The Pages Of History: New Book To Chronicle TC Libraries' History
By Ross Boissoneau | Nov. 29, 2020
Most everyone knows the history of the Traverse Area District Library: It used to be on Sixth Street and now it’s on Woodmere. But there’s so much more to the story, from its humble beginnings in the 19th century to moves to new locations, a near merger and the difficulties around the fight to create the “new” library on Woodmere in the 80s and 90s. It’s all part of an upcoming book tracing the history of libraries in Traverse City by author Heather Shumaker.
Shumaker has written a number of what she calls “life stories” for area non-profits and for families. She’s also authored books on parenting, a middle grade novel, and most recently Saving Arcadia, a suspenseful nonfiction book about the preservation of Arcadia Dunes. “Anne Magoun and Ann Swaney approached me because they knew the work I’d done,” says Shumaker.
She found the assignment particularly appropriate. “One of the first places I went to when I moved here was the Sixth Street library and got a library card.”
Magoun and Swaney are the co-chairs of the Committee to Record the Story of Traverse Area Libraries, a.k.a. CRSTAL. Magoun says the notion of writing a book about the trials, travails and finally success of building the library on Woodmere had been on her mind for years. “It’s been on the back burner for a number of people,” she says.
The first attempt to pass a millage to fund a new library in 1989 faced so much opposition the idea was tabled. When revived two years later, the issue failed. It wasn’t until 1996 that it passed, leading to the construction of the building on Woodmere.
Swaney says the approach was broadened from its original concept once they got Shumaker on board. She believed with their shared interest in history, it just made sense to start at the beginning. “Anne Magoun and I are both research geeks. The whole thing is exciting,” Swaney says.
Shumaker concurs. “The library story in Traverse City starts in the 1850s with the township library, but it was haphazard,” says Shumaker, noting it was just a couple shelves of books. In 1869, the Ladies’ Library Association was formed, which started a more formal library.

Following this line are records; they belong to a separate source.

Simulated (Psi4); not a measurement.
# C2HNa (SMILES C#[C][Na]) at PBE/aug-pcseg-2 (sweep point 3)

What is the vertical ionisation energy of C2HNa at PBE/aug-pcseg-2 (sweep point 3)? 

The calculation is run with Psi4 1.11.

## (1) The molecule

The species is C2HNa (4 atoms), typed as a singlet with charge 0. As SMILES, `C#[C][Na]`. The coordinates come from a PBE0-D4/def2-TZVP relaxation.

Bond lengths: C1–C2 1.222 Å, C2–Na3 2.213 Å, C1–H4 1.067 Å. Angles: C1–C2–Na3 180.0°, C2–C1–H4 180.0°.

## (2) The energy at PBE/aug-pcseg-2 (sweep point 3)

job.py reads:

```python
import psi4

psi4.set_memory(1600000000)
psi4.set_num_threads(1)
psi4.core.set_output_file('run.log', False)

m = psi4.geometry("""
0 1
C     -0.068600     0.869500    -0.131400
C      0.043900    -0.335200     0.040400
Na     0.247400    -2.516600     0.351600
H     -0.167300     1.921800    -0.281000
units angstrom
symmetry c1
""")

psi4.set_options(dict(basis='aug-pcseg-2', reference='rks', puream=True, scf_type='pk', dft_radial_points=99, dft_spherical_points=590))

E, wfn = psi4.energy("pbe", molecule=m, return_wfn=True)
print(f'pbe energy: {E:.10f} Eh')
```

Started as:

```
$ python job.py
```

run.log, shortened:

The two moved to different locations, even sharing the same building (though the collections remained separate), before finding a more permanent home on Sixth Street when the Carnegie Library opened in 1905. Its continued growth led to an expansion, before the new building on Woodmere opened in 1999.
“There are lots of tidbits,” says Shumaker of the history she has uncovered in her research. “Libraries were considered women’s work, like education and teaching morality.”
She says there are several parallels between the original library’s success and the eventually successful effort to fund and build the current main Traverse Area District Library. “There are a lot of tie-ins from the Ladies’ Library to the effort in the 1990s to build the one on Woodmere. The League of Women Voters really spearheaded it. There were men too, but a lot of strong women.”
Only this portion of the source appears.